From “Self Works: Diaries, Scrapbooks, and Other Autobiographical Efforts”
Slave narratives were a unique form of autobiographical writing popular in antebellum America. These narratives served as moving individual indictments of chattel slavery. Abolitionists used narratives published before the Civil War to generate support for their cause. Josiah Henson wrote one such narrative, Father Henson’s Story of His Own Life: Truth Stranger than Fiction. In his book, published in 1858 with a brief preface written by Harriet Beecher Stowe, Henson describes his life as a slave in Maryland, slave auctions, escape on the Underground Railroad, and his travels abroad promoting the abolition of slavery.

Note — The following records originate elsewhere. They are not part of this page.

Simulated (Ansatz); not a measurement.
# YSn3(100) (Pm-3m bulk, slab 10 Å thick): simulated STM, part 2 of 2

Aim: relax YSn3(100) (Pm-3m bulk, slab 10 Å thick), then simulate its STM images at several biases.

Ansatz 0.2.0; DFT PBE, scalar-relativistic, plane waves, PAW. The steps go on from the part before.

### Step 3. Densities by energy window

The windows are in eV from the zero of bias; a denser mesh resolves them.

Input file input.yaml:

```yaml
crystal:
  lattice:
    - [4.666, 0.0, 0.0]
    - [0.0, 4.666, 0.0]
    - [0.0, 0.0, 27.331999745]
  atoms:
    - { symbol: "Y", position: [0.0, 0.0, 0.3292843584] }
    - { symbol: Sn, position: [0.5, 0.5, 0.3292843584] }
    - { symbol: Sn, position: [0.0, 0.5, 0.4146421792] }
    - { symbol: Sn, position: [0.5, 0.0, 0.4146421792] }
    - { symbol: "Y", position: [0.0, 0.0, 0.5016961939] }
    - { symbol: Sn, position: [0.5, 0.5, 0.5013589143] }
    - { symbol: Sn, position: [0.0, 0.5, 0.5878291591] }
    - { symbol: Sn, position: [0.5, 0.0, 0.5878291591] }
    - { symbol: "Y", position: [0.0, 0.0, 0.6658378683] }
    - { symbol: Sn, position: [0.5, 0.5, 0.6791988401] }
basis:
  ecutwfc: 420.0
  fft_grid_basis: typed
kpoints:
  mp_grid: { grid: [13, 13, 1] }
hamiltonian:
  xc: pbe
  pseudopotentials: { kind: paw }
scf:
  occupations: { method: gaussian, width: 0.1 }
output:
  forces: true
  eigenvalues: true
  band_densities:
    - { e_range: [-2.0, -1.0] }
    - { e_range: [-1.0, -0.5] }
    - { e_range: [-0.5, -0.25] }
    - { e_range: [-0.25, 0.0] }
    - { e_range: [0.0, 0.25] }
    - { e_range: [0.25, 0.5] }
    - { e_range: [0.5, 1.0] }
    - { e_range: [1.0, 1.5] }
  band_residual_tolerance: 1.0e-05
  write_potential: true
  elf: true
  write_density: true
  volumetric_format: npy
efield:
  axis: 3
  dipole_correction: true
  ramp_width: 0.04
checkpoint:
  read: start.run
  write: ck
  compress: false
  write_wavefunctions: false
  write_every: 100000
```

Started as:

Josiah Henson, from Father
Henson’s Story of His Own Life:
Truth Stranger than Fiction,
frontispiece
Read several chapters of Henson’s narrative and consider the following questions:
- What periods of his life were covered in the chapters of the narrative you read? What were the most notable events that occurred in those periods?
- Why might Henson’s narrative have appealed to readers in the mid-nineteenth century? Use the quotation above to frame your response.
- In what way might Henson’s narrative have led readers to “consider their own lives” and enhance their “human development and understanding”? How might these effects have been useful to the abolitionist movement?
- Henson ends his narrative: “My task is done, if what I have written shall inspire a deeper interest in my race, and shall lead to corresponding activity in their behalf I shall feel amply repaid.” What does this sentence suggest about Henson’s purpose in writing the narrative? How might that purpose influence his writing?
- Other slave narratives can be located using “Slaves’ writing, American” in the Subject Index. Compare at least one narrative with Henson’s autobiography. Was it written for the same reasons? Do you think people responded in the same way to the two works? Why or why not?
The collection also includes a number of autobiographies that focus on the influence of Christianity on individual lives. An Autobiography: The Story of the Lord’s Dealings with Mrs. Amanda Smith, The Colored Evangelist is typical of such autobiographies in the collection. In the work, Amanda Smith describes her travels in the United States, Western Europe, India, and Africa as an independent missionary. What was Smith’s reason for writing this autobiography? (Hint: Check the end of the autobiography.) In what ways is this reason similar to and different from Josiah Henson’s reason for writing an autobiography? Develop a strategy for determining whether Smith’s reason is a common rationale for writing about one’s faith. Test your strategy on other works in the collection.
Literature: Autobiographical Fiction
Rather than writing the story of their life as an autobiography, some people choose to write autobiographical fiction; that is, they take events from their lives and fictionalize them. People may choose this genre because it gives them dramatic license—the freedom to change events to make them more interesting, to make people’s characters better/worse than in reality, etc. Other people may choose autobiographical fiction to protect themselves or their friends and family.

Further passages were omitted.